Whether you follow Bitcoin and cryptocurrencies or not, you’ve likely seen the headlines report on China’s recent crack down on Initial Coin Offerings (ICOs) and public cryptocurrencies markets.[1] Russia recently held a high profile conference with Ethereum creator Vitalik Bucherin, which was thought to be a huge boon.[2] But then Russia began to disavow cryptos, in  favor of their own national cryoto.[3] Many people reduced their holdings after this news broke and shouted dooms day epithets to anyone who will listen. This was followed by a handful of influential financial magnets (e.g. CEO Jamie Dimon, and others) publically denouncing bitcoin. The markets crashed by over 25% in a matter of days.

Now with the summary of recent events out of the way, I want to address at least part of the story: the part where China and Russia’s actions don’t really matter for Bitcoin and other cryptocurrencies.

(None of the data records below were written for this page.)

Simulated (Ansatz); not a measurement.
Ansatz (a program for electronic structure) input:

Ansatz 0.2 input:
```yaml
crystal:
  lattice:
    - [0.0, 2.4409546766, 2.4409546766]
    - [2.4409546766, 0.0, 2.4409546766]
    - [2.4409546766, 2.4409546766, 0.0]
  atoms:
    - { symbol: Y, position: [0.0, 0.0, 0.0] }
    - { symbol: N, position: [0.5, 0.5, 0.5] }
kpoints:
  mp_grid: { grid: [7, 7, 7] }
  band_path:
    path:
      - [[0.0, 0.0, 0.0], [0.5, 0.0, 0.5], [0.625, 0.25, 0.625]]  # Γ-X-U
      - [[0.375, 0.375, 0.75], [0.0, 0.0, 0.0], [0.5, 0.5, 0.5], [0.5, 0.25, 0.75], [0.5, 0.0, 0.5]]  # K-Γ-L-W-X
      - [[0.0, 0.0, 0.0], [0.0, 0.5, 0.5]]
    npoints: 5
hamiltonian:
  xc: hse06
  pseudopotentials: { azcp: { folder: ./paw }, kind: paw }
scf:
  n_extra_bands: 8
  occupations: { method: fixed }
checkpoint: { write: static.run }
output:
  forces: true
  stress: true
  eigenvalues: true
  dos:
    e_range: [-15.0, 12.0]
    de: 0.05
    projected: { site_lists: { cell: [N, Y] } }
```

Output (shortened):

Distributed means there is no central source of control

It is virtually impossible for any single authority (e.g. China or Russia) to exert full control over Bitcoin. Ignoring some theoretical problems which are technical in nature, as long as the Bitcoin network is secured by miner nodes all around the world, it remains distributed and highly resistant to singular attempts to control it. Even using access control techniques to restrict access to the Internet can be easily circumvented using VPNs, cellular networks, and internet protocols like Tor.

Ultimately, the real question in my mind is whether or not cryptocurrencies have become popular enough that people will continue to want them despite what their government does. If the demand remains strong, then cryptocurrencies will survive in these countries. And so far, it seems like that is the case. One key aspect of cryptos is that you can do peer-2-peer transactions, without any banks or central institutions involved. This is very similar to dealing in cash! Imagine if the government attempted to block you from trading $10 in cash with someone else? Basically impossible!

Loss of mineing farms is another’s gain

China made a big impact in the past several years by steadily increasing their mining share of the Bitcoin network, ranging from having 30% to as much as 70%[4] of the Bitcoin network hashing power. China has not cracked down on mining yet, but if they did, it would only open the doors for others to jump in. Russia, for example, has already begun courting miners who are seeking asylum from hostile governments.[5]

Mining would perhaps be less of a vacuum phenominon if Bitcoin was still a completely nascent technology. But now that the cryptocurrency is making headlines in newspapers and news shows around the world, people are paying attention. Stories of how lucrative mining can be are everywhere. The problem for individuals and small time mining operators is competition. But if that competition drops, say by 50% or more, it would most certainly create a vacuum effect, being filled quickly by opportunists.

Several countries have very favorable outlooks on cryptos

We see several examples of countries, with a money system in shambles, increasing Bitcoin and other cryptos at exponential rates. Venezula is a prime example. Basically, because their national currency has lost their people’s trust, people are turning to alternative means of value transfer. In these countries, a single Bitcoin can trade for 20-40% or more versus the more open global market. Before you get excited and think you see an arbitrage opportunity, just know that I’ve looked into it a couple of times, and unfortunately there are almost always barriers to entering these nascent markets.

Other countries like Japan, South Korea, and the United States appear to be open to having cryptos around, but they want to regulate it a bit more. Whether it’s for tax purposes, or money laundry prevention, the point is that several big player countries see a future with Bitcoin and other cryptos in it.

ICOs do need to be regulated

Initial Coin Offerings (ICOs) have emerged as a new and novel way for startups to “crowdsource” their funding. In essence, they work by creating “smart contracts” along with “tokens” on cryptocurrency networks that support these features, such as Ethereum. A smart contract is basically just a small software application that runs in a secure and reliable manner on a blockchain. These “tokens” are simply arbitrary units of value. Tokens are typically sold by ICOs in exchange for a promise of service (e.g. the token can be used to pay for the new service once it launches) or for speculation that the startup will succeed, and others will want the token in the future, thus increasing the price.

The problem is that without any regulation, these startups can basically form at the drop of a hat, and ICOs can be about as valuable as dirt. Of course, this is true if you invest in any startup, be it on a publically traded exchange, Kickstarter, or another way. You run a very high risk of losing your investment. But in most of these cases, you have someone you can rely on (like the Securities and Exchange Commission) to weed out the frauds and scammers. ICOs often do not have this.


This post focused on the (lack of) effect countries have on the future of bitcoin and other cryptocurrencies. While the markets might react sharply to negative news, these swings are emotional and temporary. If nothing else, I look at these dips as opportunities to buy into cryptos while they are lower. Year-over-year, month-over-month, cryptocurrencies have gained in value. This makes the long term prospects too good to pass up!